Treading New Frontiers
There is far too much scepticism about what futurists think of developments in vehicles, tyres and sustainable mobility. One cannot dismiss their forecasts as wishful thinking. The tyre and automobile industry is at an inflection point. Top tyre researchers, and those who watch developmental trends, caution that it is perilous to ignore the frenetic technological changes that are shaping the very future of transportation. At a time when auto sales are scaling new heights, tyre makers have no choice but to innovate in order to keep up with the pace in vehicle developments. Change is the only constant, and tyre engineers should not skid off the rapidly shifting track that represents rising consumer expectations on greener mobility.
Distinguished tyre researcher Chuck Yurkovich says tyre companies that are unwilling or unable to keep up with the pace of technology developments would soon fall by the wayside. The current situation is different from what was in the early 1970s, the Vice President of Global Research and Development with Cooper Tire said while addressing The Tire Society’s 32nd annual conference on Sept 10.
“Although tyres are still round and black to consumers, they’re dramatically different than they were in that time-frame,” he noted. Tyre manufacturers have to embrace disruptive innovations in order to survive. This is the challenge they have to take up.
This assumes greater importance in the context of the dramatic changes happening in the transportation sector. Government regulatory authorities and consumers are demanding greener and sustainable practices. With more people seeing their income levels rising, the demand for individual transportation is also increasing. The mobility sector is on expansion mode worldwide as never before. And green is the theme that is driving this growth.

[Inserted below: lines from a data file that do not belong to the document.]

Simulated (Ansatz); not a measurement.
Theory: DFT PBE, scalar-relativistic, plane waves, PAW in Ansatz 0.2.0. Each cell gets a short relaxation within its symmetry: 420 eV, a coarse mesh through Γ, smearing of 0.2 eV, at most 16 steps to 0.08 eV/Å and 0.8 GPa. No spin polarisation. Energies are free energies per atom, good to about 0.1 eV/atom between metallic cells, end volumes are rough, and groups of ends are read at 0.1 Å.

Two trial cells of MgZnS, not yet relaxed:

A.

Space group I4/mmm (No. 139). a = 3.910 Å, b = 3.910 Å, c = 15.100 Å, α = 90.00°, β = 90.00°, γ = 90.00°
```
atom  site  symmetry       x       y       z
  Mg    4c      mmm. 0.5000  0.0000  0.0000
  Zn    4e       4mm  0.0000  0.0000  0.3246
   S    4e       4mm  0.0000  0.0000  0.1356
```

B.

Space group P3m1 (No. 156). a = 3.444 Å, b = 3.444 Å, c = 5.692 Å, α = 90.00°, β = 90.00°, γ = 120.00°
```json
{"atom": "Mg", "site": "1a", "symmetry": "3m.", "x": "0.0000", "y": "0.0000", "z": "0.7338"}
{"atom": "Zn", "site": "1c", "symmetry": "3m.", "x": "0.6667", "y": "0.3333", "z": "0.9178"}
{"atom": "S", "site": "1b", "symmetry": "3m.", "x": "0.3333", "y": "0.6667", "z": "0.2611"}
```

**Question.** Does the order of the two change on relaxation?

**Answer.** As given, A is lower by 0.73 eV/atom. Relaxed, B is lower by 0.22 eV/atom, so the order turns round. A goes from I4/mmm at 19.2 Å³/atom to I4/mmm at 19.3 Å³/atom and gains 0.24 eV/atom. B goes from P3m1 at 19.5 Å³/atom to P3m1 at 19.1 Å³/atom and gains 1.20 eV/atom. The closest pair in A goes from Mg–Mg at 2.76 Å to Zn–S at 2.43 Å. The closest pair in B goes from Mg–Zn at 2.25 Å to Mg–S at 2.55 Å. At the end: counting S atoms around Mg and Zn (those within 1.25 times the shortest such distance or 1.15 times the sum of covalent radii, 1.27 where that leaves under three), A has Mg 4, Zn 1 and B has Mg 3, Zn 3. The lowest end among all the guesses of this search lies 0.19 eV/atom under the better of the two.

Analysts estimate that over 1.5 billion tyres are currently manufactured annually valued at US$160 billion. This is expected to touch US$203 billion by 2017, with green tyres accounting for 35 per cent. The trend indicates that the tyre industry and suppliers should sharply focus on developing green technologies and product strategies.
Dr James A Popio, General Manager and Director of Engineering at Ohio-based Smithers Rapra’s Ravenna Laboratory, told Polymers & Tyre Asia in an interview that with the focus on vehicle fuel-efficiency, there will be more demand for new materials and designs for tyres. There is a need to intensify research on improving fuel-efficiency by producing tyres of low rolling resistance. There should be greater use of eco-friendly fillers.
Some companies have started using innovative fillers derived from naturally-grown products such as starch and rice in a bid to reduce or replace carbon black, which is produced from petroleum. Attempts have also been made in the commercial use of bio-oils such as orange oil, soybean, corn and canola. Manufacturing light-weight and low-rolling resistance tyres is the major challenge before tyre producers, says the Istanbul (Turkey)-based technologist and independent industry consultant Ertugrul Yilmaz. He said in an interview that the use of silica in the tread compound is one solution, but even this is not enough by itself for producing tyres that are specifically meant for electric vehicles.
Another option is to develop ‘skinny and tall’ tyres with larger outer diameter fitted on large diameter rims and inflated with higher air pressure, Yilmaz said. This will certainly find wider usage in the future although the switch-over to this may be at a slower pace. “However, in my view we shall still have today’s wide and handsome low-aspect ratio tyres on the market as internal combustion engine vehicles will still be running on the roads.